We’re back to our old economists’ distinction between taste and rational discrimination:
She said the industry was still “deeply patriarchal” and remained “off-limits” to women, adding: “It remains widely accepted among investors that women — especially those of childbearing age — aren’t going to give their business ideas their full efforts and attention.”
The question being, well, not should it be true, not should they think that even, but is it true that mothers of young children focus a little less on their brand spanking new business adventure?
My own reading would be, on average, yes. This doesn’t tell us anything at all about any specific individual, it just tells us something about the distribution of desires across the population. We really do find that fathers make more than non-fathers, mothers less than non-mothers. These two points alone are enough to describe the entirety of the observed gender pay gap.
So, if it is in fact true that women with children aren’t quite as committed – on average – then what is the investor supposed to do? Ignore reality?

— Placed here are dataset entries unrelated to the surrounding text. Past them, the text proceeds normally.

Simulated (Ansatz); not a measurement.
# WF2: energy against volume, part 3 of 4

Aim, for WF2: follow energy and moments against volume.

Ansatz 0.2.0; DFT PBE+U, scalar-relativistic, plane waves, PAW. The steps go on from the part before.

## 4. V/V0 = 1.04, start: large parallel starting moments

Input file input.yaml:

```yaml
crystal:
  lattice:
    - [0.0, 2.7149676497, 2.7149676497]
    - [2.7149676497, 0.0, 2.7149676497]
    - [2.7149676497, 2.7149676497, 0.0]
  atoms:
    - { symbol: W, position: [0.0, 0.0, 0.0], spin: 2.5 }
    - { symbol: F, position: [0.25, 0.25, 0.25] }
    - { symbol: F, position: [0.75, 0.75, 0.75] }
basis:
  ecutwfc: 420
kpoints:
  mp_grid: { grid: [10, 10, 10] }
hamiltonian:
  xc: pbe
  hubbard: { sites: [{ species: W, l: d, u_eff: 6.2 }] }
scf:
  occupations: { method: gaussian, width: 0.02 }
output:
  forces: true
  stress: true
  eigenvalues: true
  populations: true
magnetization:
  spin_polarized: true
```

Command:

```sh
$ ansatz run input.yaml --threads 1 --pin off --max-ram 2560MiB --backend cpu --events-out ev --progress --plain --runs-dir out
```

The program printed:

Which is, as Gary Becker pointed out, the great joy of a market based system. Whatever your prejudices once you start interacting with that reality out there it’s going to come bite you on the bum. If it is just simple prejudice then investors who succumb to it are going to make less money than those who don’t – the solution is in the system. And if it isn’t prejudice but just that reality then we might not like the message we’re getting but that is, well, you know, that’s just reality, isn’t it?